Time as a teacher

By Derek James | June 28, 2009

teacherAnother guest editor here... I met Max at this year's ICCNS and he suggested writing a guest entry for Neurdon. The ideas hopefully compliment some of the stuff Ethan blogged about.

I'm a 4th-year PhD student in the Institute of Cognitive Science at The University of Louisiana at Lafayette. When I entered the program, I was mostly interested in AI and evolutionary algorithms. I wanted to evolve a Go-playing program. But my interests shifted, especially in my first year when I read Jeff Hawkins' On Intelligence. I thought it was great stuff, and I liked two things central to his framework: 1) The temporal aspect of cognition, and 2) The crucial role of feedback. He made a convincing case that every modality and skill is essentially a matter of learning and processing sequences. So that's where I started focusing my attention.

Ethan's entry discusses the particular case of using the temporal regularities in input to form invariant object representations. I'm going to discuss the more general case of how a network model can be structured in order to exploit the temporal structure of input in order to form representations of sequences. I believe that if we can understand how a system can learn and subsequently process a sequence such as C->A->B in an unsupervised manner, using time as the teacher, then we've got a basis for understanding many cognitive processes, from the formation of representations of musics and language, to visual object recognition, to somatosensory representations, and so on.

I believe the way in which we learn a song and the way in which we learn to recognize a toy duck are very similar. Both are learned and processed sequentially, with one important distinction. The song is order-sensitive, i.e. the order of the input matters, whereas the sequences representation of objects is order-invariant. Whether the duck moves from right to left or left to right, or is rotated clockwise or counterclockwise, or is zoomed in and out, you still recognize it as a duck.

I began working on a model of unsupervised sequence learning that focuses on order-sensitive sequences, under the assumption that such a model could then be generalized to learning and processing order-invariant sequences.

I was a bit frustrated that in Hawkins' book he didn't provide many details about how learning might occur. He briefly mentions Hebbian learning and says that it could by an underlying mechanism for the framework he proposes, but he doesn't say how. Hawkins has gone on to co-found a company devoted to implementing his vision with Dileep George. So I followed up by reading George's 2008 PhD dissertation "How the Brain Might Work: A Hierarchical and Temporal Model for Learning and Recognition". The model is a hierarchical Bayesian approach which uses a method called temporal pooling. If I'm understanding it correctly, the model is exposed to a bunch of stimuli and then builds representations based on the likelihood of a stimulus at a particular point in time transitioning to another stimulus at the next time step. This is essentially how learning occurs in nodes at lower levels of the hierarchy. What I was a bit disappointed to find out is that the top-level node, which associates these representations with a unique identifier (e.g. "dog") is supervised.
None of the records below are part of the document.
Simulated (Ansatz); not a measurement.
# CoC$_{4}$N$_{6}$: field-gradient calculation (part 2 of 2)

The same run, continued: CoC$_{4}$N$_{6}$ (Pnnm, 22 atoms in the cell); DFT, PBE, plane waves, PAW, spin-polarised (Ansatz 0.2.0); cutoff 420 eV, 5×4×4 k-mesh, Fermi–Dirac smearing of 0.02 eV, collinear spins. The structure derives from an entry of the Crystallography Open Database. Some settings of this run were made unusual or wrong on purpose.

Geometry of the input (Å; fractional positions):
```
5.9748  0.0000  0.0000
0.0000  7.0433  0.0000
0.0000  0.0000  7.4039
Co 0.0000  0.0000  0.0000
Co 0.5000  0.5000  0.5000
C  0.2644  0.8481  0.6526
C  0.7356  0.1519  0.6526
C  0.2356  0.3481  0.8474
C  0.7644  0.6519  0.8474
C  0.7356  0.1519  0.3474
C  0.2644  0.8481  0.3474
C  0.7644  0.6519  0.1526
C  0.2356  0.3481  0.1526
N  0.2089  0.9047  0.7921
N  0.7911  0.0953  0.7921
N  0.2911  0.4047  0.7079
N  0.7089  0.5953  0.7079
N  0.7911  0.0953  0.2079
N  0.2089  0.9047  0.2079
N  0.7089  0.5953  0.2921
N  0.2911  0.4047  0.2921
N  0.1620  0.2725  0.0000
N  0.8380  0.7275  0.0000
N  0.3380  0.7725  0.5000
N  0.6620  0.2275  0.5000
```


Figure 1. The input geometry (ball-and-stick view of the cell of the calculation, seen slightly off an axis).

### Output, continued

So I set out to design a simple model that was grounded in neurophysiological learning mechanisms that tried to answer this central question:

How might order-sensitive sequences be learned in an unsupervised way, exploiting the temporal structure of the input?

I chose to use a neural network model composed of leaky integrate-and-fire units. The learning mechanism would be spike-timing dependent plasticity (STDP), which seemed a natural fit for learning causal relationships in time-varying input.

The basic approach I used was that of recruitment learning [Feldman, 1982; Valiant, 1994], in which a random graph structure allocates representations to "free" nodes through the conjunction of activity of nodes feeding into them. But we know the neocortex is not a random graph structure. The neocortex has a high degree of hierarchy and regularity in its connectivity patterns. So how might that structure be used to recruit representations of sequences?

Here's the basic building block for my model:

figure1

In its current state, the model only uses feedforward excitatory connectivity, though I plan to incorporate feedback in later iterations. Basically this module consists of input nodes a and b, delay units a' and b', and output units 1 and 2. The delay units mirror the state of units a and b, delayed by some interval. In actual neural systems, the delays may be a result of axonal length, synaptic delays, or other mechanisms. We know there are delays in the transmission of signals in the brain. The underlying motivation here is that those delays are actually a feature which exploits the temporal nature of input in order to learn and process. In other words, its a feature, not a bug. The connection with circles denotes a winner-take-all (WTA) mechanism.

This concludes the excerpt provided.